Girl eating Nutella

28 signs your child may be French

You know how it is. You give birth to what you think is a perfectly normal British child. Sure, the birth may have taken place in France but you’re confident that your influence is strong enough to turn your child out as British as Coleman’s mustard, rain at Wimbledon and fighting in pub car parks. The baby grows, starts to develop a personality of its own, eventually speaks. Certain things your darling says and does seem unusual, even alien. Little by little you begin to suspect – with horror – that your child is, in fact, French.

I’ve listed the 28 most common signs of Frenchness in children. If your child displays 10 or more, please report them to the British consulate immediately.

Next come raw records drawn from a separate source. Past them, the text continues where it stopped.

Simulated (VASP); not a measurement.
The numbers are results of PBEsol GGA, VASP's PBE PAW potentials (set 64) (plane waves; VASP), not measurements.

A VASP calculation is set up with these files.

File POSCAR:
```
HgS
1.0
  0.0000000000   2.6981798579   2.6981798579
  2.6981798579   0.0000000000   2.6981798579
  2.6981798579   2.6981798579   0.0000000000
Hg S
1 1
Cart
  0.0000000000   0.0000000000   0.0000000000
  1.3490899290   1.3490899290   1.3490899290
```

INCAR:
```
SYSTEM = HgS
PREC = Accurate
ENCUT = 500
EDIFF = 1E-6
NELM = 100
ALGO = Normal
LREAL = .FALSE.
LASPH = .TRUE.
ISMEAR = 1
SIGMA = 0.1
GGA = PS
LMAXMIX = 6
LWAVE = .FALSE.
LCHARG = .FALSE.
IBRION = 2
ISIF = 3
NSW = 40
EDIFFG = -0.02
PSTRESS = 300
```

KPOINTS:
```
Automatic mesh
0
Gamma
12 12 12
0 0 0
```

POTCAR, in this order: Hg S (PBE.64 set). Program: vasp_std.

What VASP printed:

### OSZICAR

  1. They have an intense relationship with someone called ‘Doudou’ (basically a rag with a face).
  2. They say “Oh la la!” WHICH IS FREAKIN’ ADORABLE.
  3. When they hurt themselves, they say “Aïe!” instead of “Ow!”
  4. Arguments contain frequent references to “having the right” to do something, like they’re little lawyers.
    child lawyer

    “Tu n’as pas le droit a faire ça!”

  5.  Meals in restaurants aren’t stress-filled because of their intense “No, you cannot leave the table until everyone is finished” training that began shortly after birth.
  6. The theme tune to Trotro is ingrained in your brain forever. (No it isn’t “trop trop rigolo!” Shut up, you badly drawn donkey-boy.)
  7. For them hot chocolate is a morning drink, whereas you know it’s really for bedtime.
  8. They have a better knowledge of cheese than you.
  9. They love all Kinder products.
  10. Caca!!
  11. Caca-boudin!!!
  12. They pout convincingly.
  13. And have that shrug/eyebrow-lift thing down pat.
  14. They speak French better than you and their accent is TO DIE FOR.
  15. The majority of the time they are on holiday from school, or it feels like it to you anyway.
  16. Nutella isn’t some once-a-year wonder product but something they take for granted.
  17. You give them baked beans for lunch and they’re all, “Qu’est-ce que c’est?”.
  18. They dip bread products into milk when any fool knows that’s biscuit-only territory.
  19. They pronounce it ‘Speederman’.

    It’s SPY-derman

  20. In the slightest breeze they are wrapped up head-to-toe in thick layers, like some ancient duchess on a cure by the seaside.
  21. They can ski.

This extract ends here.